This paper presents a comparative financial analysis of PepsiCo and Coca-Cola using horizontal and vertical analysis techniques applied to both companies' income statements, balance sheets, and cash flow statements. Horizontal analysis tracks each company's year-over-year performance trends, while vertical analysis examines how individual line items are weighted relative to total revenue and assets. The paper evaluates each firm's revenue growth, cost management, debt structure, and equity position across fiscal years 2010 and 2011. Findings indicate that while both companies experienced margin compression and rising costs relative to revenues during this period, PepsiCo demonstrated comparatively better cost control and financial discipline, making it the stronger investment candidate based on the data examined.
This paper presents a financial comparison of PepsiCo and Coca-Cola. The comparison of the two companies is facilitated by the use of Generally Accepted Accounting Principles (GAAP), which means that the financial statements of both companies are constructed, broadly, according to consistent methodologies and criteria. As a result, there should be direct comparability between the statements of these two companies.
Two main techniques are used for this comparison. The first is horizontal analysis, where the results of a company are compared against its own past results. The second is vertical analysis, where the results of each company are examined on a year-over-year basis according to how different line items are weighted relative to a base figure. The two companies can also be compared against each other on this basis. Horizontal analysis allows the two companies to be compared in terms of which is growing faster or controlling costs more effectively. Vertical analysis allows for a direct comparison of how their line items stack up β for example, which firm has lower fixed costs or a higher gross margin.

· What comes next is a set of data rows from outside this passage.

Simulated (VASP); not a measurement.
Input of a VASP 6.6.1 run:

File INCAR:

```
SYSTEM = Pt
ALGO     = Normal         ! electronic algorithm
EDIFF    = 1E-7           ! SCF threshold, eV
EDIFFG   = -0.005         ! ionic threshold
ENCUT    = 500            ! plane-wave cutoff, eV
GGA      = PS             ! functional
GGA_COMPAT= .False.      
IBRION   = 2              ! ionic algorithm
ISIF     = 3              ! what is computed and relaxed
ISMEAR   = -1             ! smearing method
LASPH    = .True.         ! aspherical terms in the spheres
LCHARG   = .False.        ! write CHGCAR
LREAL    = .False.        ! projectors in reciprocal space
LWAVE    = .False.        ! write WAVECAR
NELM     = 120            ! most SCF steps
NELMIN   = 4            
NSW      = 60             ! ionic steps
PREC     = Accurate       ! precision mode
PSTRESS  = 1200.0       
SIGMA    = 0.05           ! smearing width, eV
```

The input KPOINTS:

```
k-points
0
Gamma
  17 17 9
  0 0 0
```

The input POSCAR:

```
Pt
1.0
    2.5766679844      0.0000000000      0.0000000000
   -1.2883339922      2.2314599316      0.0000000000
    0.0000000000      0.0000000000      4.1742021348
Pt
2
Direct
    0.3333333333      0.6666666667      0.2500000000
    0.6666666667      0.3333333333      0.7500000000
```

This report consists of five parts. The first two sections present a horizontal and vertical analysis of Coca-Cola. The next two sections present a horizontal and vertical analysis of PepsiCo. The fifth and final section compares the two firms on the basis of the preceding analysis and draws conclusions about the financial condition of both companies. The objective is to determine which of these two companies represents the stronger investment opportunity.
Coca-Cola's total revenue increased 32.5% in fiscal year (FY) 2011, compared with an increase of 13.3% in FY2010. This growth is attributed in particular to gains in Asia, as well as improvements in the economic environment in the United States, where the economy stabilized after a prolonged period of recession and sluggish growth. However, the company's cost of revenue increased 43.5% β compared with 14.4% in FY2010 β meaning that Coca-Cola's costs rose faster than its revenues. This is a cause for concern, as it signals eroding pricing power. Ideally, the company would either drive down supplier costs or raise consumer prices in order to preserve its margins. Selling, general, and administrative (SG&A) expenses increased 68.2% in FY2011, following a 27.2% increase in FY2010 β further evidence that cost controls have been relatively poor. These types of overhead expenses should not grow significantly faster than sales.
On the balance sheet, Coca-Cola's current assets increased 18% while current liabilities increased 31.2%, again highlighting that FY2011 was a challenging year. Long-term debt decreased 2.7% in FY2011, but this followed a substantial increase of 177.5% in FY2010, suggesting that Coca-Cola's overall financial position has been weakening. Growth in total equity was only 1.1% β far below the rate of growth in revenues or expenses β compared with a 25% increase in FY2010.
A horizontal analysis can also be applied to the statement of cash flows, which sometimes reveals aspects of a company's performance that the income statement alone cannot. Although Coca-Cola's revenues increased in FY2011, the faster rate of cost increases is reflected in the cash flow from operations, which decreased 1% β a modest but disheartening decline following a 16.4% increase the prior year. As a result, the company curtailed its investing activities. Additionally, because the stock price was relatively depressed due to weak performance, Coca-Cola retired significantly more stock in FY2011 than in the previous year in an effort to support the share price.
In FY2011, Coca-Cola's cost of revenue represented 39.1% of total revenue, up from 36.1% in FY2010. This increase confirms that the cost of goods sold is rising faster than revenue β a negative trend that, if sustained over the long run, will have serious consequences for the company's financial health. The operating margin declined significantly, falling to 23% in FY2011 from 39.1% in FY2010. This sharp drop underscores how much Coca-Cola has struggled to control costs even as revenues have expanded.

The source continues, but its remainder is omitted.